Lessons from the Gettysburg Address

August 24, 2017

With all the posting in the past few days regarding our past as it touches the present I have been silent but thoughtful. I wish now to share those thoughts. . .

November 19, 1863 one of the greatest American presidents addressed a crowd of citizens in a field where hundreds of Americans were laid to rest and where four months earlier the greatest single battle of the American Civil War had been fought – Gettysburg.

So much has been said about Lincoln’s address that day at Gettysburg. It is the most famous presidential speech in our history and, remarkably, the shortest (272 words). Heralded as the greatest use of the English language and parceled into book titles for Civil War study and essays on issues of political and ethical morality; let us, for a moment, reflect upon one of its phrases.

There were 51,000 casualties at the Battle of Gettysburg. All of them were Americans. On November 19, 1863 Lincoln said, “It is for us the living rather, to be dedicated here to the unfinished work which they who fought here have thus far so nobly advanced.” What exactly did our 16th president mean when he used the words, “unfinished work”?

Some would conjecture he was speaking of the federal dead who had fought for the preservation of the Union, and they would be right. Others would say it was the abolition of that peculiar institution – slavery – and they too would be right. Still others would declare the “unfinished work” was to end the Civil War. Yes, that too was certainly meant by Mr. Lincoln. To understand fully its meaning, it is not possible to pull this phrase out of context. It must be interpreted in light of the overriding theme of Lincoln’s presidency – “union”.

America was immeasurably blessed to have had such a man as Abraham Lincoln in the Executive Manson (White House) during the darkest four years of our nation’s early history. In his heart was the restoration of the divided nation. For him there was some larger and nobler reason for her existence that transcended the blood and tears of the sectional schism that had torn her asunder. Hoosier-reared Lincoln perceived that reason.

If men who had been created equal were to enjoy the fruits of freedom individually, it would only be possible in a “united” States. Though the North was more industrialized than the South, it would be greatly weakened by the permanent severing of its southern extremity. The future of the country in whole from East to West depended on a unified North and South. Any historian now will agree that America could not have become what she is today, especially in light of the two world wars in the past century, had the South remained cut off from its northern brother.
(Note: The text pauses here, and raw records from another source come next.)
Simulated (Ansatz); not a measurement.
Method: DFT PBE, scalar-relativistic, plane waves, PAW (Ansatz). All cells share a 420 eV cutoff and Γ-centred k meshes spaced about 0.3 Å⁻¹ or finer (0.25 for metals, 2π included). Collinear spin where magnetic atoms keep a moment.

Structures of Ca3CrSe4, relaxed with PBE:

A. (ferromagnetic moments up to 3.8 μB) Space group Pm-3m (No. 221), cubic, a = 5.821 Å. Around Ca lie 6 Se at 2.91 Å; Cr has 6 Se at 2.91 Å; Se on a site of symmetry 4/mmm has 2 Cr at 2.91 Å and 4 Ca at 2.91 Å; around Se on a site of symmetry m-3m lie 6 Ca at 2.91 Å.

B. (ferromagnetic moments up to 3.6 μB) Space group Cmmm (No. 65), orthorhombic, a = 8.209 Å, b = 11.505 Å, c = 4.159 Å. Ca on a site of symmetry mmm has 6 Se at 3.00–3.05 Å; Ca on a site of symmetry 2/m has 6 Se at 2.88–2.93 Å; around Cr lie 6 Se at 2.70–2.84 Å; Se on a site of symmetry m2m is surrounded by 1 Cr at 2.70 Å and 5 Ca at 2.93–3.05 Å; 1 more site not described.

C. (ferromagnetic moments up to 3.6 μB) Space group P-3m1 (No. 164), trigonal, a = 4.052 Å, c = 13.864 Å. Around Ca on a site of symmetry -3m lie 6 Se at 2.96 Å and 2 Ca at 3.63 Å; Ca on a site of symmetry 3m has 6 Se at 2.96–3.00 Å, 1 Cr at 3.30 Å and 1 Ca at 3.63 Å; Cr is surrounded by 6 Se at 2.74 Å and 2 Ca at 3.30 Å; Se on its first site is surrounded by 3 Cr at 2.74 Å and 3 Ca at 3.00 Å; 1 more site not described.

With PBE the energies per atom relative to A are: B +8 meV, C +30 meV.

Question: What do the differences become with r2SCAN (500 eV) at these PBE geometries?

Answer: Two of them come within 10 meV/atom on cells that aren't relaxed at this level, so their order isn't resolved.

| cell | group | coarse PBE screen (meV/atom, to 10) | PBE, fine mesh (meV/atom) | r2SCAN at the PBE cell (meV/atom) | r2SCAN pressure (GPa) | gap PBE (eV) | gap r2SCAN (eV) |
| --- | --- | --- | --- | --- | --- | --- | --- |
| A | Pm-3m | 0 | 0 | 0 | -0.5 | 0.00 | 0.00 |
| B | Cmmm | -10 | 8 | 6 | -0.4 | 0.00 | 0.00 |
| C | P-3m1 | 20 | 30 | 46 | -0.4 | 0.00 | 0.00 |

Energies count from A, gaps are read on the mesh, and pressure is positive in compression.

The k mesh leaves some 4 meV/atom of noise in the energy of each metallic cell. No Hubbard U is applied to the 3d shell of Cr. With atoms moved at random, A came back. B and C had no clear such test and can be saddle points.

In reflection, we have come so far in these 154 years since that overcast November day in Gettysburg, Pa. But we have further to go. The “unfinished work” of advancing freedom so that all men around the world can experience democracy, as we have so graciously known it, requires in Lincoln’s words, “increased devotion”.

The ennoble act of voting we enjoy demonstrates the purest form of that unified, democratic “government by the people” to which Lincoln alluded. The many humanitarian and charitable institutions in America, which work in unity to promote the cause of freedom for which so many Americans in all wars died, exercise Lincoln’s “government for the people”. When this nation under God prays for the nation’s leadership, holding them accountable before God, thus demonstrating its trust in God, we truly then are a “government of the people”.

Fighting among ourselves does not solve our problems. It did not in Lincoln’s day, and it cannot in ours. We have choice. It is our basic human right. In America we each may exercise that right in free speech. We may not agree with each other, but we must defend each other’s right to disagree. Then, because we are a Union, we labor together for the resolution and betterment of all.

Perhaps, in Lincoln’s immortal words, we have not finished the work, but in the indomitable spirit of the Gettysburg Address, we here today, the living, can be inspired from our past and all its memorials to renew our lives for what Abraham Lincoln dreamed and died for – that the United States of America would remain united and would not perish from the earth.